TROLLing dataset no. 100 is published!

The Tromsø Repository of Language and Linguistics (TROLLing) is happy to announce the publication of the 100th dataset in the repository!

Congrats to Lukas Sönning from the University of Bamberg as the author of this special dataset in TROLLing! His dataset on the acquisition of two English vowel categories by German L2 learner (Sönning 2021) marks a further important milestone in the history of TROLLing. The dataset is part of a series of seven datasets that Lukas Sönning has published in TROLLing to support his dissertation Phonological variation in German Learner English (Sönning 2020) defended at the University of Bamberg.

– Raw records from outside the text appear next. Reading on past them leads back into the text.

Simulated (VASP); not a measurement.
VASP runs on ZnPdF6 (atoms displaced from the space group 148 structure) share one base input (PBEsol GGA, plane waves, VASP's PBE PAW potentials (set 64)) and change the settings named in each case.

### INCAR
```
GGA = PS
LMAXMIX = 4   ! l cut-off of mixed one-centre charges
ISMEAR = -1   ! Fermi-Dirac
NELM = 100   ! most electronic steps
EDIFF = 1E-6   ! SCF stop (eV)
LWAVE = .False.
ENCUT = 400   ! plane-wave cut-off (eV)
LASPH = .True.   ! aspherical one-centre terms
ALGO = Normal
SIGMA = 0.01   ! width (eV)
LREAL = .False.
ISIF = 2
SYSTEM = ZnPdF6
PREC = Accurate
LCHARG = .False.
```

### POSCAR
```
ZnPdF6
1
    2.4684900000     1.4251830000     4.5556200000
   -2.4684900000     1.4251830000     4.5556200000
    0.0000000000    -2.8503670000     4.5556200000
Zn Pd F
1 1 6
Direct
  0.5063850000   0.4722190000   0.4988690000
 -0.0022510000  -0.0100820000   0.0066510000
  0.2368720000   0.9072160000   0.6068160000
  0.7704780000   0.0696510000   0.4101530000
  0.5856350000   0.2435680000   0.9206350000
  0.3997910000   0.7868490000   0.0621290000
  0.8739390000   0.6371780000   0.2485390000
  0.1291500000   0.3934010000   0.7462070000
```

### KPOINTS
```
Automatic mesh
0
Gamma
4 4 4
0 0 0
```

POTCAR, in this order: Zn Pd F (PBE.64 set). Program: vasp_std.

We are glad that more and more researchers are discovering TROLLing as a curated and trustworthy repository for sharing their data in way that is aligned with the FAIR Guiding Principles for scientific data management and stewardship (Wilkinson et al. 2016). Based on the Dataverse repository software, TROLLing was launched in 2014 and has ever since been operated by the University Library at UiT The Arctic University of Norway. The establishment of the repository was initiated by professors Laura A. Janda and Tore Nesset, both working with Russian linguistics at UiT. Laura and Tore’s mission was to provide linguists worldwide with a trustworthy, community-driven repository where they could share their research data, statistic code and other linguistic material and thus promote the transparency and reproducibility of linguistic studies. The repository is managed and curated by Helene N. Andreassen and Philipp Conzett, both Senior Subject Librarians for Linguistics at the UiT Library. TROLLing is a special collection within DataverseNO (https://dataverse.no/), which in 2020 was CoreTrustSeal certified as a sustainable and trustworthy repository.

Though 100 datasets over a period of more than six years may not seem a lot, the increasingly steady influx of dataset submissions from both established researchers and junior newcomers that we have seen during the last year indicates that focus on transparency and reproducibility of linguistic research is gaining ground in the international scholarly community.

Ever since the beginning, the curators of TROLLing have sought to learn from and contribute to the international discussion on good research data management. Since 2016 they have been active members of the Research Data Alliance Linguistic Data Interest Group, a community-based network which so far has worked out The Austin Principles of Data Citation in Linguistics (2018) and The Tromsø Recommendations for Citation of Research Data In Linguistics (2019). Several of its members have also contributed to the forthcoming Open Handbook of Linguistic Data Management.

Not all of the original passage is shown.